When David McVicar’s scintillating production of Mozart’s opera, Così fan tutte, returns to the Sydney Opera House in August, it will be conducted by a leading maestra, Zoe Zeniodi, the first Greek conductor to grace the pit.
The trademark realism of all McVicar productions will be on show in what is considered the most improbable of operatic plots – and that’s saying something – as he makes magic out of a joke about fidelity and sex that goes too far.
Briefly, Don Alfonso makes a bet with Ferrando and Guglielmo that their fiancées, Dorabella and Fiordiligi, cannot be faithful to them. Their maid Despina advises them to find new lovers. Ferrando and Guglielmo turn up, now disguised as Albanians, and the plot gets even sillier.
But pianist-turned-conductor Zeniodi, who also conducted Cosi for Queensland opera last year, has a soft spot for a work that has such a different take on love, even though its title, Così fan tutte, has the sexist meaning of All Women are the Same or Thus Do They All.
Most people think Cosi is a comedy, but Zeniodi believes that McVicar has found the drama and the sense of what happens between the lovers at a deeper level.
Nicknamed “Ms Dynamite”, Zeniodi is one of the five female conductors featured in the 2023 film, La Maestra, but hers hasn’t always been an easy path.

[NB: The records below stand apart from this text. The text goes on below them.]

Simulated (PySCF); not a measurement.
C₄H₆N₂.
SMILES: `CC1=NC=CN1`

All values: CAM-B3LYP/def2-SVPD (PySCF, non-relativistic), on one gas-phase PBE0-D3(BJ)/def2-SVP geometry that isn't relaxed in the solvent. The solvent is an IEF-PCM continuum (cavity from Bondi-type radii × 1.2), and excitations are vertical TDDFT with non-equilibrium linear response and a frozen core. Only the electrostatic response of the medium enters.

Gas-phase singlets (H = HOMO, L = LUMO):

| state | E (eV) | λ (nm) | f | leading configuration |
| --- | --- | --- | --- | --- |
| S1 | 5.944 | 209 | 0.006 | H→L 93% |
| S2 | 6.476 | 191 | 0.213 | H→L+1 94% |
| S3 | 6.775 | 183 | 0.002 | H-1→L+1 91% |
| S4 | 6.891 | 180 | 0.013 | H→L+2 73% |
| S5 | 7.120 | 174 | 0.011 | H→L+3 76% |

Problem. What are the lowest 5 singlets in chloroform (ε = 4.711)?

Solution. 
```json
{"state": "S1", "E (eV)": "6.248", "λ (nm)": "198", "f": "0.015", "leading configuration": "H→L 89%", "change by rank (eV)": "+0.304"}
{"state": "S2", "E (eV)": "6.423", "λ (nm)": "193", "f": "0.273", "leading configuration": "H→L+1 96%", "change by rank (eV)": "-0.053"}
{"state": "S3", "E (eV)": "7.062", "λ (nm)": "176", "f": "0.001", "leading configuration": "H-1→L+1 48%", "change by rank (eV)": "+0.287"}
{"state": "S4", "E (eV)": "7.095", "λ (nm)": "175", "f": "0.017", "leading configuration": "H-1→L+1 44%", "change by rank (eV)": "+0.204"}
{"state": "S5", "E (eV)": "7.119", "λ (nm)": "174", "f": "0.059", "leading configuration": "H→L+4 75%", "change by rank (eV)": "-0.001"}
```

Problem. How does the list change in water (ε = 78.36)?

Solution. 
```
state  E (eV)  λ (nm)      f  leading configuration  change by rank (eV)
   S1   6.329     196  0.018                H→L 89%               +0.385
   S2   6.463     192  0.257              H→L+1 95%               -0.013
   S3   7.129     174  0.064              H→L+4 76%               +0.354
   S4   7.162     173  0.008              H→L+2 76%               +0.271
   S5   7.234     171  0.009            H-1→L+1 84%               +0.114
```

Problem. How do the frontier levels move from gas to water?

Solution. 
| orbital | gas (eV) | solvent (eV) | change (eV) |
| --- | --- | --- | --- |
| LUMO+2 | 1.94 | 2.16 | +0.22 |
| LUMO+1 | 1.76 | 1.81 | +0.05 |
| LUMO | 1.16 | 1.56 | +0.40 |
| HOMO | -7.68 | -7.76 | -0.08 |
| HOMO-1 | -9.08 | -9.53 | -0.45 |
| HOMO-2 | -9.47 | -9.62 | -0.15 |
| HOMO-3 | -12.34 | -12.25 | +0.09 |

With a doctorate from the University of Miami and qualifications from the Royal College of Music and the Mozarteum in Salzburg, she’s been conducting operas all over the world.
She now joins a formidable line-up of women conductors – the others are Teresa Riveiro Böhm, Lidiya Yankovskaya and the CSO’s Jessica Cottis – to hold the baton for Opera Australia this year.
Globetrotter she may be, but Zeniodi proudly calls Athens home.
Her complex schedule means dividing her time between Greece, where their twins (one boy and one girl) mostly live, Australia and the UK, where her husband, a psychiatrist working for the NHS is based.
“I spend half the year travelling, but my husband sort of commutes to Greece and I have huge family support in Athens,” she says.
“My job is my job, but I don’t want my children to miss out… my husband can move about and we can enjoy long Greek summer holidays.”
There are not many female Greek conductors, she says, and fewer who conduct opera, but things are changing and, she believes, people are all past the point of talking about minority “outsiders”.
In 2015, when she was pregnant, it was different and, although people were careful what they said, she was aware she was often let go because of pregnancy. But back in Greece, she found inspiration and community.
Opera has brought her to Australia, first in Queensland during 2022 and 2023 and now, in a one-off arrangement, she’s been invited to conduct for Opera Australia.
“I’m in love with Australia,” she says.
“I feel at home here, it’s my third time in the country and I will keep coming so long as they invite me.”
Besides which, it’s a treat to be conducting McVicar’s very famous production.
It may be McVicar’s stage production, but musically, as she says, “you leave a stamp; you leave a small part of yourself as the audience and the artists join forces”.
Mozart, she believes, understood life totally and especially in Cosi, written towards the end of his life, he had important things to say about humanity.
“But he said them in an easy way, and with so much acceptance… it is an intimate work about small people, but Mozart has developed a language so deep,” she says.
“The duets and the sextets reflect what it is to fall in love.”
Now that she has a chance to do Cosi for a second time in Australia, she can refine her views.
“Different productions bring a different type of risk… I feel I am now able to go deeper into Mozart’s view of humanity.”
Così fan tutte, Sydney Opera House, until August 17.